In this article, we’ll provide an overview on Seller preparedness, expectations, and mindset.
Seller Impact on a Written Agreement
When a letter of intent or purchase agreement is submitted, it is based on information and conversations provided. If that information is incomplete, contains a lot of “ballparking” or “guestimates,” omits material facts, or contains errors or imprecise language, issues will surface and lead to repricing or failed transactions that can cause Sellers considerable stress.
Front-Loading Information
That said, the more the Seller can embrace an up-front mentality that includes thoroughness and transparency, the greater the chance of success. Here is a partial list of information that could be provided to a Buyer. This information should be assembled into a data room prior to the listing going live.
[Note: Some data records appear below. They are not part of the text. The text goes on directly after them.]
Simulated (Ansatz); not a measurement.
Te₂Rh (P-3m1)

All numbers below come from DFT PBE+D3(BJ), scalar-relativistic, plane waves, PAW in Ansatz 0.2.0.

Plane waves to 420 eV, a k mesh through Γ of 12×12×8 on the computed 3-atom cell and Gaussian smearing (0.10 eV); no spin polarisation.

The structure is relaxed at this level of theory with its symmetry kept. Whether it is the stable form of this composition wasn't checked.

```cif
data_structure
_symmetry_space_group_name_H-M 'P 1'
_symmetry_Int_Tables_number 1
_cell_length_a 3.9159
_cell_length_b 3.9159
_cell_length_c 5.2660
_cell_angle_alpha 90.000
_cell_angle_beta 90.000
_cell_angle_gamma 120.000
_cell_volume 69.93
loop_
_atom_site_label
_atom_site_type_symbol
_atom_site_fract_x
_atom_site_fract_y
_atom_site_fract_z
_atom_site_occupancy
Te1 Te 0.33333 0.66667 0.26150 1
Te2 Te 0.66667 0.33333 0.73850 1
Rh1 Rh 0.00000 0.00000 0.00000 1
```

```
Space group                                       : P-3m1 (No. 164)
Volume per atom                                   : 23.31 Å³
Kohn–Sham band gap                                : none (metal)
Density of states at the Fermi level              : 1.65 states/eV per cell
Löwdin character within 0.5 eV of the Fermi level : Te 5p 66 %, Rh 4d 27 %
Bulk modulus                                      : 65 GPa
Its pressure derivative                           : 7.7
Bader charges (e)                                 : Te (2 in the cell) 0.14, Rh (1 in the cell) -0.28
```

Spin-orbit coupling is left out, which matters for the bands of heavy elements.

- Listing: Public summary of the business including high level sales and profit numbers, asset and inventory values, employee count, lease figures, customer concentration issues, owner’s role and reason for the sale, ideal buyer
- Post-NDA: CIM (Confidential Information Memorandum or business summary) and summary reports
- Meetings: Details on operations, Owner’s role, Buyer’s plans, training and transition, deal structures
- Due Diligence: tax returns, detailed reports, credit card and bank statements, responses to the Buyer
Foot on the Gas Pedal
When selling a business, the Seller must continue to run the business and maintain solid performance. This can be challenging on top of the demands of the sale. Declining businesses are much less likely to close, and if they do, will put considerably less money in the owner’s pocket. After the close of every month, Buyers will demand updated income statements. Pre-closing meetings will cover topics such as updated financials, backlog and forecasts, details of an owner transition or owner employment agreement, succession strategy, retention plans, anticipated staffing changes, timing of changes to be implemented by Buyer, communication plan to employees and key customers, account transfers and logistics
Selecting the Buyer: Given this level of commitment to a Buyer, the Seller should have an idea of the ideal Buyer and minimum skills and traits. Prior to a signed agreement, part of the Seller’s role is to assess the Buyer’s background, mindset, concerns and where they will need help from the Seller. The Seller needs to make determination as to whether or not they can support this particular Buyer’s success.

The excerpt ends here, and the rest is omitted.